I have a simple problem: I want to transfer the weights of one model to another, such that only the final layers of the model differ, an MLP for example.
I am loading the pretrained model with `load_state_dict, but it tries to copy ALL the weights of the pretrained model. How do I copy only the weights that I want, or that are existing in the model (aka, same layer name)?
I don’t know why but my previous post disappeared. Therefore, I am posting the solution once again:
def load_weights(self):
pretrained_dict = torch.load('model.torch')
model_dict = self.state_dict()
# 1. filter out unnecessary keys
pretrained_dict = {k: v for k, v in pretrained_dict.items() if k in model_dict}
# 2. overwrite entries in the existing state dict
model_dict.update(pretrained_dict)
# 3. load the new state dict
self.load_state_dict(model_dict)
# 4. create final layer and initialize it
self.linear = nn.Linear(self.output_size, self.n_classes)
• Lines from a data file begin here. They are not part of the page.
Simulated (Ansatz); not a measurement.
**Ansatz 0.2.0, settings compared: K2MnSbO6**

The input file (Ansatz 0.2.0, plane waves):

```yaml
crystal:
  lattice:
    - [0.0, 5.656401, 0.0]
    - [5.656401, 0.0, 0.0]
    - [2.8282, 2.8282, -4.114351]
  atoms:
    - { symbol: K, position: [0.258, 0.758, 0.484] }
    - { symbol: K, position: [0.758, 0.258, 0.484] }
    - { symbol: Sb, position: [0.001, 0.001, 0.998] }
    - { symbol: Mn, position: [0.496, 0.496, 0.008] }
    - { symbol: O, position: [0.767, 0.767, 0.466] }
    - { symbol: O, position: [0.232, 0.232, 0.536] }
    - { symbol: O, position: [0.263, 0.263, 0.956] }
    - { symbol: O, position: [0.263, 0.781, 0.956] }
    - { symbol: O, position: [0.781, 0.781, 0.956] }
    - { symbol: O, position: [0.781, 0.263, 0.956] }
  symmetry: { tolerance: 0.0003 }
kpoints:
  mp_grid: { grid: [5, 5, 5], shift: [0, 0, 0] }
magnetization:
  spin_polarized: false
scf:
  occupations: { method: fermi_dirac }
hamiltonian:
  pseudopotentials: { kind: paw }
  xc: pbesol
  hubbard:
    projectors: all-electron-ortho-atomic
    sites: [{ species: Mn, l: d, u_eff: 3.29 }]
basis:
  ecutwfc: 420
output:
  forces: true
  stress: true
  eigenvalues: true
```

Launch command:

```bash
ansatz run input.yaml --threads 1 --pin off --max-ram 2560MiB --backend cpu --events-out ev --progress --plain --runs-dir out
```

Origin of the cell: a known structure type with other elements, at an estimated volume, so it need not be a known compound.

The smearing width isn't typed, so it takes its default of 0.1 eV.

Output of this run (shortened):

torch.nn.init.xavier_uniform_(self.linear.weight)
self.linear.bias.data.fill_(0.01)
self.cuda() # put model on GPU once again
Hi, I use the above function to transfer training weight from another model. However, once I use model.apply(load_weights), and try to train the model, my weights don’t update. Is there any additional step after this function that should let optimizer update the weights?